The learned Dr. Lushington in THE INDUSTRIE [1854] (Spinks, 54; 2 Eng. P.C. 297) remarked as follows: "What would become of belligerent rights if, when you search vessels

under hostile colours, you are to be told 'this is not a Russian vessel; it is neutral, or nine-tenths is neutral. You are quite mistaken; it is entitled to restitution at the hands of the Court.' It is manifest that the right of search under these circumstances would be destroyed. It is clear that the whole trade of an enemy might be carried on with perfect impunity, and all the naval force of France and Great Britain would never be able to carry into execution those rights which they are undoubtedly justified in exercising by the Law of Nations." He added that in that case he entertained no doubt, and condemned the vessel.

The same learned Judge, in giving judgment in THE PRIMUS [1854] (Spinks, 48; 2 Eng. P.C. 291), said: "There are two questions to be disposed of in this case: the one regarding certain claims for a share in the ship and the other relating to the cargo. The first is a pure question of law, whether the persons who now claim, and who are admitted, for the purpose of argument, to be neutral subjects, are entitled to have the ship restored. On the part of the Crown it has been contended that the flag and the pass are binding upon all persons having property or shares in the ship. In support of this principle, authorities have been brought before the Court which must govern it in this and all similar cases. The only distinction attempted to be established in the present case is that this is property in the vessel belonging to neutral subjects, which existed antecedent to the breaking out of the war. It has been urged" (continued Dr. Lushington) "that I ought to take notice of that distinction, but I apprehend that not only the authority of Lord Stowell, but every argument he used, go the whole length of saying, that whoever embarks his property in shares of a ship is bound by the character of that ship, whatever it may happen to be. If he reap the benefit accruing during peace, he must also take the consequence of war."

The Attorney-General, in his argument, submitted that he was entitled to claim condemnation, although at the present time he was not asking for an order of sale. He argued that on a true construction of the Prize Courts (Procedure) Act, 1914, section 20 of the Naval Prize Act of 1864 was (for the purpose of this case) in full force and effect, and that thereunder the Court was required either to condemn or release the captured ship.
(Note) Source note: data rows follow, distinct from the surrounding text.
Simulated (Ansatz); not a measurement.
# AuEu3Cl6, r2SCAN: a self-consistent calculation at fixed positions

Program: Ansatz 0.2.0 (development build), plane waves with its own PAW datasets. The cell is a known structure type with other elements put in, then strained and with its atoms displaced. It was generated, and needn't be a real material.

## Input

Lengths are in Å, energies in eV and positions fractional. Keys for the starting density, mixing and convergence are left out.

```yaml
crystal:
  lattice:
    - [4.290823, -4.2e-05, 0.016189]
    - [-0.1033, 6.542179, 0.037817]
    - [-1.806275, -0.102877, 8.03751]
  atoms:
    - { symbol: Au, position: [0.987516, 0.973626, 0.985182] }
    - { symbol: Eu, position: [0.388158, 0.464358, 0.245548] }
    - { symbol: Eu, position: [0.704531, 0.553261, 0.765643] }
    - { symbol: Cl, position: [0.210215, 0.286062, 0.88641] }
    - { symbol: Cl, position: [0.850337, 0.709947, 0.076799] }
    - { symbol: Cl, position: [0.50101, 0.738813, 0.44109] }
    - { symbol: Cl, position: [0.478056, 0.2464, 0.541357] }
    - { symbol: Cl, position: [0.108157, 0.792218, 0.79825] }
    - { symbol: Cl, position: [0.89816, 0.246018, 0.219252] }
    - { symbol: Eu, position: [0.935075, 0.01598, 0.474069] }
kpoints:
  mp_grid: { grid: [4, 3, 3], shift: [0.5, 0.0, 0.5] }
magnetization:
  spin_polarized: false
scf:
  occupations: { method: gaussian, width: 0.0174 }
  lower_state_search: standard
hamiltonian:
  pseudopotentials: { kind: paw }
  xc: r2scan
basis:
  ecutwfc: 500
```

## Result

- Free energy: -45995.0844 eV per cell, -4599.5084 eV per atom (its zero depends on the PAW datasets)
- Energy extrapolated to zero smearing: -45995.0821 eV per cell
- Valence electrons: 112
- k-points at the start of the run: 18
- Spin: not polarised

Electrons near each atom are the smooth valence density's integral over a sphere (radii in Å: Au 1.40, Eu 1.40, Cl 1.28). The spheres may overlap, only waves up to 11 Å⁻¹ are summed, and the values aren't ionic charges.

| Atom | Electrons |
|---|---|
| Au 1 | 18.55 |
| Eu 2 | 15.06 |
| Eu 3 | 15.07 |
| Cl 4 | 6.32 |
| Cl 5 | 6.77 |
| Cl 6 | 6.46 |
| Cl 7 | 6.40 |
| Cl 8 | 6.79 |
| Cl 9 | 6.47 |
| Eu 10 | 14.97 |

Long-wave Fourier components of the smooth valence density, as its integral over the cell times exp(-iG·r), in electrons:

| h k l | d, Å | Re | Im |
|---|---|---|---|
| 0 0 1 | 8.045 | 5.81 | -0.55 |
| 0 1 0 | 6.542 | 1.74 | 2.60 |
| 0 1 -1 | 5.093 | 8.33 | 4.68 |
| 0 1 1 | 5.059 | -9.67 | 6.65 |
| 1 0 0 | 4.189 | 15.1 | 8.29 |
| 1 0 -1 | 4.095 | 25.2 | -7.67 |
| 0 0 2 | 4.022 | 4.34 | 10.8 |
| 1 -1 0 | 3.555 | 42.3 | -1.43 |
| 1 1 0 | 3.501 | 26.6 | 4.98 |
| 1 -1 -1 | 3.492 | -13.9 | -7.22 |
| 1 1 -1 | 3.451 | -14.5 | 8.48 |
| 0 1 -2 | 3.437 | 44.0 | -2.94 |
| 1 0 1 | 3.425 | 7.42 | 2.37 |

Counsel for the claimants, on the other hand, submitted that the Court should decline to order condemnation, and should

instead order a detention of the ship. He argued that section 20 of the Naval Prize Act of 1864 had been repealed by the Prize Courts (Procedure) Act, 1914, and that inasmuch as the new Prize Court Rules of 1914 came into force in this Colony on September 3 last, the Court should have regard to Order XXVIII. rule 1 thereof (notwithstanding its direction that this case should be continued under the Rules of 1898). Order XXVIII. rule 1 of the Rules of 1914, reads: "Where it is held in a suit for condemnation that the ship is an enemy ship, but in pursuance of some international convention, or otherwise, is only liable to detention and not to condemnation, the decree shall direct the marshal to retain the ship in his custody until further orders." Pressed as to what international convention or otherwise he relied on, counsel said he relied on the third article of the Sixth Hague Convention, and on article 6 of the Order in Council of August 4, 1914 (promulgated in this Colony on August 5). He quoted the recent case of THE TOMMI AND THE ROTHERSAND (ante, p. 16; [1914] P. 251), and referred to that of THE R. C. RICHMERS. (Times, Sept. 25, 1914).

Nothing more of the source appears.